Experimental Environment

Cuki is implemented on Alluxio, which is compiled using Maven and run with Java. It also relies on Presto and Hive to function properly.

To save you the trouble of setting up all these components, we provide two ways to get a pre-prepared environment. You can SSH into our pre-prepared machine in the AWS Cloud or deploy the environment yourself.

Remote Machine via SSH

We provide an AWS EC2 server and have all the dependencies well-prepared.

You can contact us to get access to the machine (ip address and password etc.) anytime during the artifact evaluation process. After that, you can log in via ssh:

ssh -p {password} atc23@host

The home directory contains the following files:

├─ download                 # dependencies
    ├── apache-hive-3.1.3-bin 
    ├── apache-maven-3.5.4
    ├── aws
    ├── hadoop-3.3.1
    ├── jdk1.8.0_151
    ├── jmx_prometheus
    ├── mysql-connector-jar-8.0.30
    ├── prometheus-2.37.0.linux-amd64
├─ alluxio                  # the cache system with Cuki
├─ presto_cuki              # the query system with Alluxio
├─ presto-data              # Presto data directory
├─ wss-estimation           # the WSS estimation of Cuki

Deploy your own environment

Dependencies are:

hive 3.1.3
maven 3.5.4
hadoop 3.3.1
java 8
prometheus
mysql 8.0.3
S3

The recommended Linux kernel version is 3.10.0-229.el7.x86_64.

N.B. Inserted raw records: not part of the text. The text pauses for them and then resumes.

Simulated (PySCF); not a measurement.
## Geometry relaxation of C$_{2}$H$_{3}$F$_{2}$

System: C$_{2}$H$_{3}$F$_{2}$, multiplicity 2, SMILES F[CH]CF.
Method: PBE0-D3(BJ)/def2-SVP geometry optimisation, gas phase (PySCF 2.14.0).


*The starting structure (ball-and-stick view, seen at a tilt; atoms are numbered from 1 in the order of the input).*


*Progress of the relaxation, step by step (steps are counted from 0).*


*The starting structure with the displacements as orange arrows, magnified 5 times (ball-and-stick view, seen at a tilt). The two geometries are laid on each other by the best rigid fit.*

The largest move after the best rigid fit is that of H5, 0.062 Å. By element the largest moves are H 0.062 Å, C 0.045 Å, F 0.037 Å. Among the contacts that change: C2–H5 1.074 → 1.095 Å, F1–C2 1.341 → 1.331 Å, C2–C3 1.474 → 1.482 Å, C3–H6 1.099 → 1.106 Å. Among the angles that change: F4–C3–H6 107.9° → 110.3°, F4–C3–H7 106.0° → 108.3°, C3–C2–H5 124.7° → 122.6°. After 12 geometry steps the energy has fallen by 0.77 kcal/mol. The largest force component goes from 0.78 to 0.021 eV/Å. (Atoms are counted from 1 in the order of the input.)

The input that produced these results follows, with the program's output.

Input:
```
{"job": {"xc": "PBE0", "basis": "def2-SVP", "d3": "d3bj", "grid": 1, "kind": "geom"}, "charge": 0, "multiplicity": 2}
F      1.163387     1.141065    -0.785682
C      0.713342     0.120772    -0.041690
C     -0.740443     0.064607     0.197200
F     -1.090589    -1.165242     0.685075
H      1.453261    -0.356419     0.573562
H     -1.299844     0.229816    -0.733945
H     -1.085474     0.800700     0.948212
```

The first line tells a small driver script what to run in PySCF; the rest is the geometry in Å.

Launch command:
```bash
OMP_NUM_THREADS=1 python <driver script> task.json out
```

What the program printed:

In our experiments, each machine has 32 GB memory and Intel Xeon(R) Gold 6248 CPU with ten 2.5GHz cores. The Linux system is Centos 7.

After you clone the Git repo, the repo name should be renamed as follows:

The "Cuki-Artifact-WSS-Estimation" should be renamed to “wss-estimation”.
The "Cuki-Artifact-Presto" should be renamed to "presto_cuki".
The "Cuki-Artifact-ALLUXIO" should be renamed to "alluxio".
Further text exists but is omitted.